The Alaska Marine Highway System has a completed design for the crew quarters that will be installed on the Hubbard, and officials now are processing paperwork to put out a bid for the work within the next eight weeks.
"We're hoping to be in a shipyard somewhere ... by the first of November. That's our goal," said Capt. John Falvey, general manager of the marine highway, in an interview Monday. "We don't know where. Could be here, could be the Lower 48."
The installation is being funded with Federal Highway Administration money, Falvey said, but he declined to say how much the installation might cost.
"We've got an engineer's estimate in mind, but I'm not going to quote that because folks will be bidding on it," he said.
A October 2018 news story by Haines public radio station KHNS regarding a public meeting in Haines with AMHS officials about the Alaska-class ferries cited a cost estimate of between $13 million and $15 million per ship to install the crew quarters. https://khns.org/amhs-proposes-new-plans-for-upper-lynn-canal-service
When planning work on the Alaska-class ferry, along with its sister vessel, the Tazlina, started more than a decade ago, the pair were envisioned operating as day boats making daily runs between Juneau, Haines and Skagway. Consequently, neither vessel was built with crew quarters.
But at the start of 2019, AMHS revised the planned service routes for the ferries to have the Tazlina run in the Lynn Canal to replace the AMHS fast ferry Fairweather and to have the Hubbard replace the older state ferry Aurora while continuing that vessel's route in Prince William Sound, due to cost concerns and because the ferry dock in Haines had not yet been modified to allow the ferries to load and unload cars in time to comply with the U.S. Coast Guard's 12-hour crew work limit.
The Tazlina conducted runs in the Lynn Canal that summer and in 2020, but the Hubbard has not seen passenger service since it was completed in 2019.
That's because, without crew quarters, the Hubbard wouldn't be able to efficiently run between Whittier, Cordova and Valdez in that region while complying with the Coast Guard labor caps.
"Many of our runs stretch beyond that 12 hour day. ... We can't run that ship in Prince William Sound as a day boat because you'd have to be overnighting the crew. ... You'd only be able to run one leg a day, overnight, one leg a day, overnight. And that gets very costly, very tricky with crewing because you still gotta have a crew on at night. And you gotta have a crew in a hotel. You have to run the boat the next day," Falvey explained. "So ... the crew cabins are going to increase ... the vessel's ability to basically run to any of our ports."
Falvey said the marine highway hopes to have the quarters fully installed within eight to ten months. The timeline will vary depending on who wins the contract proposal.
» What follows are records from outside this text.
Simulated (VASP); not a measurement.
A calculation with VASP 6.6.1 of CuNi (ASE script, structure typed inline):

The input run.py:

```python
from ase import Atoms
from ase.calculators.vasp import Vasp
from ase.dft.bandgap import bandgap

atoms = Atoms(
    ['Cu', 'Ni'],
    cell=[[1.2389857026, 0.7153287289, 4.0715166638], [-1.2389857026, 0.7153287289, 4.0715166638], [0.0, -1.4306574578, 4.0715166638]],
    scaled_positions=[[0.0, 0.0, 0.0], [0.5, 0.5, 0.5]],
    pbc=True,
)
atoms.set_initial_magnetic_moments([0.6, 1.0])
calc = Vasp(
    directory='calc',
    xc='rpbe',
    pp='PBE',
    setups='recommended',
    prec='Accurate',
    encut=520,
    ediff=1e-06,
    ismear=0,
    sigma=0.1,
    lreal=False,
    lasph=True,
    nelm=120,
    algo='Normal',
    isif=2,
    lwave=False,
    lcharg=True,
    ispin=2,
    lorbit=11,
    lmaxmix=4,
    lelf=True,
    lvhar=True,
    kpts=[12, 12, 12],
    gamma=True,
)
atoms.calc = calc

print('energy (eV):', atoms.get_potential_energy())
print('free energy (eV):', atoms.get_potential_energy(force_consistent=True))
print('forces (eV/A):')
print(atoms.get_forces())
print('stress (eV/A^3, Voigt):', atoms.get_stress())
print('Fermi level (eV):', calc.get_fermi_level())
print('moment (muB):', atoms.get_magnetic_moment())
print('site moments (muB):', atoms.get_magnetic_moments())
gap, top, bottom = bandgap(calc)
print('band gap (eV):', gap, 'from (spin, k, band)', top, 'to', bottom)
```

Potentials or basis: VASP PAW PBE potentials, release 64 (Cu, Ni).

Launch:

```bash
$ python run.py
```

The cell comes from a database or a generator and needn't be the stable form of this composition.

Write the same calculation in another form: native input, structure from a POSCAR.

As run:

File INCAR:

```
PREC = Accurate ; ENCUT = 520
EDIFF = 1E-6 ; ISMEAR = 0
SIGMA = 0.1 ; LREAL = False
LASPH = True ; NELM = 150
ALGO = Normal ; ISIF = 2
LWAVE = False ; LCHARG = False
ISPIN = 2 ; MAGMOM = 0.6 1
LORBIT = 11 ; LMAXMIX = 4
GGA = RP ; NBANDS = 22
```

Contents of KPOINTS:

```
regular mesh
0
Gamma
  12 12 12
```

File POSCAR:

"Embedded within these bids are timelines that shipyards can deliver with what they see in the design," he said. "Different shipyards, some are smaller than others, or busier than others — depends upon the size of the yard, depends upon the workload that the yard has got."
There will be other hurdles to clear, Falvey explained: The ship has no crew, and lacks a certificate of inspection and certification from the American Bureau of Shipping. AMHS officials are aiming to resolve those issues by the time the quarters are fully installed.
"Once we get into the yard, see what the timeline is — you know, as far as when we think we're going to get it delivered — then we will start bringing permanent crew onto the ships to start working through ... the certification process: the ... the Coast Guard certificates, the ABS certificates," said Falvey. "And the goal is, hopefully, between eight to 10 months, we're sailing it out of a ship yard somewhere with a full crew on it, fully certified."
He said AMHS still isn't sure whether the Hubbard will run in Prince William Sound or in Southeast Alaska once it's equipped with the crew cabins: "We haven't really made that decision yet. That's still a ways away."
He's also unsure how the state will proceed with work on its sister ship, currently located in Juneau.
"We don't know yet what we're going to do with the Tazlina yet," Falvey said. "We're going to do one boat at a time."